A review by fictionfan
Gandhi and Churchill: The Rivalry That Destroyed an Empire and Forged Our Age by Arthur Herman, Arthur Herman

5.0

Cometh the hour, cometh the men...

Two of the most iconic figures of the 20th century, Gandhi and Churchill met only once, but spent much of their lives locked in a battle over the future of India, a battle that would have repercussions far beyond the borders of that nation and long after both men had quit the political stage.

The scope of this book is huge. Herman gives us parallel biographies of both men from birth to death, a full political history of India under the Raj, and a wider look at the impact the battle for control of India had on the British Empire in the East and on the course of the bloody history of Europe and, indeed, the world in the first half of the century. He handles it superbly, remaining even-handed throughout, showing both men's failures and weaknesses as well as their strengths, and how the intransigence of each grew out of their personal histories. There's no sycophancy here, but neither is there an attempt to vilify either man – Herman suggests that neither deserves the reputation for unalloyed greatness that they tend to have been given in the popular mind in their respective nations, but both worked hard all their lives to achieve what they genuinely believed was for the best, for both nations.

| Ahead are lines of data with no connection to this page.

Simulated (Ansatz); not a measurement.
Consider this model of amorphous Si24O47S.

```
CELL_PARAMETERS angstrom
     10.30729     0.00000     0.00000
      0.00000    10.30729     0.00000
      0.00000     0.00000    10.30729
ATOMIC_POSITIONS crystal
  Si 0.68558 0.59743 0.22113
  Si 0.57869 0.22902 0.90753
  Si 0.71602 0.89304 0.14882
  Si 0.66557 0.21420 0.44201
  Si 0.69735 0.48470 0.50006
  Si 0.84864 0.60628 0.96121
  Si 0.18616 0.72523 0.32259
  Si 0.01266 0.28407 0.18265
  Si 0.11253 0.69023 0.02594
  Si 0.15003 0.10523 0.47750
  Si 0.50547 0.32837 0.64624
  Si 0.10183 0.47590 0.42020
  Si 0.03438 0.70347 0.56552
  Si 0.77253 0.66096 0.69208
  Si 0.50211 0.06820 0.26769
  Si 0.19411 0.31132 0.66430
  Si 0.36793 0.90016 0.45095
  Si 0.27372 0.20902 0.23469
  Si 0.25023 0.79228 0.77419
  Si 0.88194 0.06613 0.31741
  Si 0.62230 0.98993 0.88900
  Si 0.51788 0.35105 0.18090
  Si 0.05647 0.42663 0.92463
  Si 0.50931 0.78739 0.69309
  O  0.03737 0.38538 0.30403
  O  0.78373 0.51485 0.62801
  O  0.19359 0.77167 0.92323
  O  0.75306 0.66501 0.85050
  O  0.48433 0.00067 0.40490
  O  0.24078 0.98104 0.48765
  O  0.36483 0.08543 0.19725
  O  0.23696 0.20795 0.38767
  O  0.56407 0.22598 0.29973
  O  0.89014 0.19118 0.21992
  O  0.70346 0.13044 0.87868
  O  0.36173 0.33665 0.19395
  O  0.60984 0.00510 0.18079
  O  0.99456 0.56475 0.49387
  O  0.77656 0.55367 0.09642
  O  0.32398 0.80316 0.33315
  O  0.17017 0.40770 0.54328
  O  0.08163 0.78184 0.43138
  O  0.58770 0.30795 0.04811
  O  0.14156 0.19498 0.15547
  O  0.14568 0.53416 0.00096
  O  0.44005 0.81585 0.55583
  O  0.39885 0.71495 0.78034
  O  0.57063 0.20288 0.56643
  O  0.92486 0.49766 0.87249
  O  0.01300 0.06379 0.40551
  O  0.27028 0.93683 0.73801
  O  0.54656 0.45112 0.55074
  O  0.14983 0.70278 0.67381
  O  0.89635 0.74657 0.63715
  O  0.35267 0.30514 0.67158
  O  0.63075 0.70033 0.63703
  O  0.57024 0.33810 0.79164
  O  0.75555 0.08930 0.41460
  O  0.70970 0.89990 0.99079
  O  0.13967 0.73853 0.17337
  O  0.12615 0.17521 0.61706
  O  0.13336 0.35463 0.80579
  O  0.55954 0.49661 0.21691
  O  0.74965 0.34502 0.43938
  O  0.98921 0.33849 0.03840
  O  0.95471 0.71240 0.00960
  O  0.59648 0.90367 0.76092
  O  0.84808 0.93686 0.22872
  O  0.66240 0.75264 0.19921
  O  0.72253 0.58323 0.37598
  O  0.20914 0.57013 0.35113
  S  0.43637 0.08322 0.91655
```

Born just five years apart in the middle of the 19th century, both men grew up with the Victorian attitude to Empire. Churchill's father had been Secretary of State for India and been instrumental in annexing Upper Burma, and Herman suggests that Churchill's lifelong desire to live up to the expectations of the father he lost in his youth affected Churchill's attitude to maintaining the Empire throughout his life. Gandhi, like most high-caste and educated Indians of the time, was a supporter of the Empire in his youth, and indeed for much of his political career, fighting for equality for the races within the Empire rather than independence from it, until quite a late stage in his life.

Equality for the Indian races, that is – both men were fundamentally racist, as was pretty much the norm at the time. Churchill believed in the innate superiority of the white races, happy to give self-ruling Dominion status to the white colonies populated by good Anglo-Saxon stock, but believing in a more direct form of rule of the other colonies, since he believed they were not capable of governing themselves. The British attitude was to differentiate even between those other races, in India seeing the Muslims as a fighting people who were the backbone of the Indian Army, while Hindus were seen as having weaker, less manly attributes. Gandhi believed that Indians, or rather Hindus, were spiritually superior to other races; and his racism is further shown during the period he spent in South Africa, fighting for equality of the educated Indians in the country, but appalled at being expected to use the same doors as Africans. At this time Gandhi's desire for equality didn't include the low-caste Indians in South Africa either. Herman clearly shows the parallels between the class and race attitudes of the Britons and of the Indians – the idea that the British Empire was in some way exclusively racist is shown as a too simplistic belief. Indeed, one of Churchill's motivations in denying Indian independence for so long was his somewhat prophetic belief that the withdrawal of the Raj would lead to appalling consequences for the minorities or politically weak groupings in Indian society – specifically the Muslims and the Untouchables.

Herman draws other parallels. Both men knew what it was to fail – Churchill in the disastrous Dardanelles campaign in WW1, Gandhi in his various satyagraha (non-violent resistance) campaigns which rarely achieved any real gains and frequently descended into violence and riots. Both men lost the trust of their colleagues and were politically sidelined, to be later recalled at moments of crisis. Both men knew how it felt to ask other men to give up their lives for a cause. Both men could be brutal in pursuit of their aims – Gandhi refusing to compromise on full independence, even as violence, massacres and mass movements of refugees devastated the nation; Churchill allowing vast numbers of people to starve in the famine of 1943, unwilling to divert resources from the war effort elsewhere.

And Herman concludes that, despite successes along the way, in terms of their hopes for India both men ultimately failed. The partitioned India that finally achieved independence was not the one Gandhi had dreamed of and worked for, neither politically nor spiritually. And Churchill lived long enough to see the dismantling of his beloved Empire, which he had hoped that victory in WW2 would preserve, and the diminishing of Britain as a global force. But after death, both men would become almost mythic in their native lands – Churchill as the great war leader who stood alone against the Nazi threat, and Gandhi as the great spiritual leader of his nation – two formidable forces who influenced the world, though not always perhaps in the ways they intended.

The book covers so much it's impossible to give even a real flavour of it in a review. In short, it is a stunning achievement. Herman writes brilliantly, making even the most complex subject clear. He has the gift of knowing what to put in and what to leave out, so that the reader feels fully informed without ever becoming bogged down by a lot of irrelevant details. Even on the bits of history that he mentions more or less in passing – the background to the Suez crisis, for example, or Kashmir – his short explanations give a clarity often missed in more detailed accounts. And his writing flows – the book is as readable as a fine literary novel, a great, sweeping saga covering a hundred years or more of history, populated by characters we come to know and understand. Quite possibly the best biographical history I have ever read, and one that gets my highest recommendation.